A common rhythm for scaling Agile

Why are so many companies struggling to scale Agile practices? Why new approaches, such as Scaled Agile Framework, or SAFe, have taken over in the past few years? In my opinion the fundamental reason is that Agile, while promoting the right principles, was never designed to be an enterprise-wide operational model. As it creates obvious improvements at a team level, certain executive level challenges prevent an effective scaling of Agile to the entire organization. These challenges have always existed and they created numerous inefficiencies in traditional project management methodologies. The biggest problem continues to be effective alignment of all teams towards a common goal.

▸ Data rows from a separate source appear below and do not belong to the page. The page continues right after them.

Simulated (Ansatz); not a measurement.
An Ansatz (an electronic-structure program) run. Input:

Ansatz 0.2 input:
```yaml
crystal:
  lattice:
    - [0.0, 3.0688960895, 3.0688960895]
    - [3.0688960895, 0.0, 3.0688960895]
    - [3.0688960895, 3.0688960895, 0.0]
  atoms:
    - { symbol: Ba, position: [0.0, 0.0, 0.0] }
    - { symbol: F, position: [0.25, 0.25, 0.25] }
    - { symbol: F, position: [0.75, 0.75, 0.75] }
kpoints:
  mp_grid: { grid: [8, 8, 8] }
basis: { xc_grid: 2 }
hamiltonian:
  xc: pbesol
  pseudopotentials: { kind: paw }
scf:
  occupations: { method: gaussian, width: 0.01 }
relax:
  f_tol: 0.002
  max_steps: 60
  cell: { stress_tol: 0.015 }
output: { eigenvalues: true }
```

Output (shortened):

During initial implementation Agile shows excellent results. Teams improve their collaboration and communication, they establish execution rhythms and organize work effectively. What not to like? At the same time, the problem of prioritization never went away. It probably even became more visible. The weight shifted to a new role, introduced by Agile, called Product Owner.


This role quickly became critical to the overall success of product delivery, and execution in general. The person who ended up in this role became the process constraint. Those projects that had strong Product Owners generally did much better than those that struggled with their product ownership. So the problem became not the execution, which now operated with increased efficiency, but rather planning and prioritization.


As you can see the success of Agile teams resided with the rest of the business, which still had to have a clear understanding of what to do and when. While Scrum and other techniques offered the ability to more effectively execute work and more frequently align on the direction, the longer-term vision remained unaddressed.


This represented one of the reasons for me to combine select Agile ceremonies and artifacts with other business methodologies. One of those business approaches is Theory of Constraints, which provides tools specifically designed for thorough and effective goal definition, organizational planning and prioritization.


So if you are struggling with scaling Agile, try adding a few tools and techniques offered by Stream Theory. Focus Wave and Strategic Roadmap assist with long-term planning. And as for the execution, below is a simple and effective solution which has been successfully tested and can provide a common organizational rhythm. All planning, execution and reporting can be standardized and organized around this schedule.


Organizational Rhythm

When it comes to managing execution, there is nothing like Sprints and Daily Standups. These simple ceremonies, which are common and well known in various business functions, are the backbone of a common rhythm for planning and executing work. This helps sync up executive and operational decisions and base them on common metrics. Stream Theory relies primarily on 3 ceremonies:

  1. Daily Standups

  2. Operational 1-2 week Sprints

  3. Executive Quarterly Sprints

Monthly enterprise-wide alignment on the ongoing change initiatives can be added, if the situation calls for it.


Executive Sprints are meant to check the status of the strategic goal for a particular period and the progress of projects, planned to achieve it. Depending on the goal, the update can be about the execution of the Strategic Roadmap or about the Continuous Improvement Backlog. The schedule works as a "heart beat", pumping change through the organization. With this approach, Senior Leadership and the rest of the employees are continuously aligned, minimizing unnecessary change.